While the two have a long history of public and private sparring, including the feud between Donald Trump and Angela Merkel, the intensity of this week’s tit-for-tat has even dyed-in-the-wool Atlanticists questioning the stability of the alliance.

“It’s a catastrophe for the transatlantic relationship,” said Maximilian Terhalle, a German international security analyst and commentator, adding that both sides bear some blame for the recent collapse of the relationship.

With NATO allies set to mark the 70th anniversary of the alliance’s founding in just three weeks, the acrimony between the U.S. and Germany threatens to overshadow an event many had hoped would help to repair a deep rift between two longtime partners that increasingly look more like frenemies.
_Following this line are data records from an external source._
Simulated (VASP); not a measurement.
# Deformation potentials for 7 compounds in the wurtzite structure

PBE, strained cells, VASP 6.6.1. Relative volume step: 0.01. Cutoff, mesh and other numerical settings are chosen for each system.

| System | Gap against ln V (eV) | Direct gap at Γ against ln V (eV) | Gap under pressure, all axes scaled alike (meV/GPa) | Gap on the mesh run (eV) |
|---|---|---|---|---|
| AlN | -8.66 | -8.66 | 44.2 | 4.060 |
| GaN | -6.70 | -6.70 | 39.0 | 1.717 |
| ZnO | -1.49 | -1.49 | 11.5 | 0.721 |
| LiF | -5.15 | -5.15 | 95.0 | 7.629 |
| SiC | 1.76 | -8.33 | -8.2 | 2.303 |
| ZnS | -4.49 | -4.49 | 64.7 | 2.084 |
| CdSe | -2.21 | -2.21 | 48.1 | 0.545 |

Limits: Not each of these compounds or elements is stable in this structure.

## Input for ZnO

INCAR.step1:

It’s become accepted wisdom among Germany’s political elite that the U.S. is no longer a reliable partner.

About the only thing the two sides seem to agree on these days is that the other is at fault.

“We have to accept that the U.S. is no longer the stable Western partner that it once was,” Friedrich Merz, a prominent Christian Democrat, told a group of German MPs this week.

What was notable about the comment is that Merz, who recently lost the contest to succeed Merkel, is also chairman of Atlantik-Brücke, a transatlantic lobbying group that has been a bastion of the German business and political establishment for decades.

Merz isn’t alone. It’s become accepted wisdom among Germany’s political elite that the U.S. is no longer a reliable partner.

What’s curious about that view from the American perspective is that neither of those issues has any direct bearing on the U.S. commitment to European security. The U.S. operates military bases across Europe and has continued to expand its operations there under Trump.

Though the president hasn’t been shy about criticizing European allies for their modest military spending, the U.S. has continued to fulfil its commitments, recently sending troops to Poland, for example, as part of NATO’s response to Russian aggression in Ukraine.

In congressional testimony on Wednesday, Kathryn Wheelbarger, an acting assistant U.S. defense secretary, said that Washington is close to being in agreement with Warsaw about building a permanent presence in Poland, a project the country’s president once dubbed “Fort Trump.”

Nonetheless, the widespread perception in Germany — both among politicians and the public — is that Europe can’t rely on the U.S. as it once did. That view was bolstered by a report that the Trump administration was considering demanding that allies pay for the full cost of U.S. bases in their countries, plus 50 percent.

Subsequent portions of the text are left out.